Take Back The Polaroid Press

Take back tweet

I showed little discretion about my plan for Montreal: write Notes Towards A Short Film About Flying, a fractured love story about escape told in the unfinished parts and notes of a screenplay. Formally it was bang on, a lovely little mixture of straight prose and script, leaving room for improvisation and a mess of ideas. The problem was the content just wilted, vapor thin as it was. It took the work of an afternoon to see that the medium and the message just didn’t gel.

I thought about the time I’ve got open to me here, and besides realising I can really blitz through threesixfivestart it occurred to me that I’ve never really gone through my last project, The Polaroid Press, either to tidy it up for the purposes of a permanent archive or to just think about what works and what doesn’t.

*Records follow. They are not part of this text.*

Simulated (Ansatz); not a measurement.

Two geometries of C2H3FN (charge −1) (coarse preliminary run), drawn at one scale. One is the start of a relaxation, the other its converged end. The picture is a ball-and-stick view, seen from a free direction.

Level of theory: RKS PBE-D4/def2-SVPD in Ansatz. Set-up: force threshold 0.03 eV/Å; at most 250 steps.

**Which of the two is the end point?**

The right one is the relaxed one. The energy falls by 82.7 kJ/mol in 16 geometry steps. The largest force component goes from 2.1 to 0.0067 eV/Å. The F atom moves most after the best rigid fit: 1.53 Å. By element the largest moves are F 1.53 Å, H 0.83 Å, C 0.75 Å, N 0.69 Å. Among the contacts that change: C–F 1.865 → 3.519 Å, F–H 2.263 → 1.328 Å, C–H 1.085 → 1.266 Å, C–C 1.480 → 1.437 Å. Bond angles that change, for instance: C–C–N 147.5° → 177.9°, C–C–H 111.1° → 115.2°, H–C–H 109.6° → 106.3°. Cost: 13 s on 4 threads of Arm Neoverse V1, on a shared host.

It’s been six months since I finished Her Wilderness And Waves, the final Pressing of the project. There are words and phrases in those stories that even now I cringe at, but many many more I’m stunned actually came from me. New favourites have billowed up, Nostalgia & Before The Dawn Heals Us in particular spring to mind, and in going back through it all I’m starting to learn the things I am better at, and the moments of distance I need in a text for it to really sing.

Another surprise was appreciating just how small the pieces of myself and the people I know in there are. When I talk about The Polaroid Press I often risk making it sound like a diary project, but it’s really a body of fiction. I’d be wary of anyone taking an idea of me from it, not least because I hide myself a lot better than I hide my impressions of others.

The big realisation is that, as a complete project, The Polaroid Press means too much to me to restart it. From the stab in the dark moments it started with to the very complete final entry it actually works, and I’m very proud of it. As a format I have no doubt I’ll use it again – Liz Greenfield has received one in the post about a photo from Team Comics trip to Stockholm, and My Sentimental Melody, my first contribution to Julia Scheele’s How Fucking Romantic, already demonstrate that – but they won’t be Pressings, just stories in the shape of The Polaroid Press.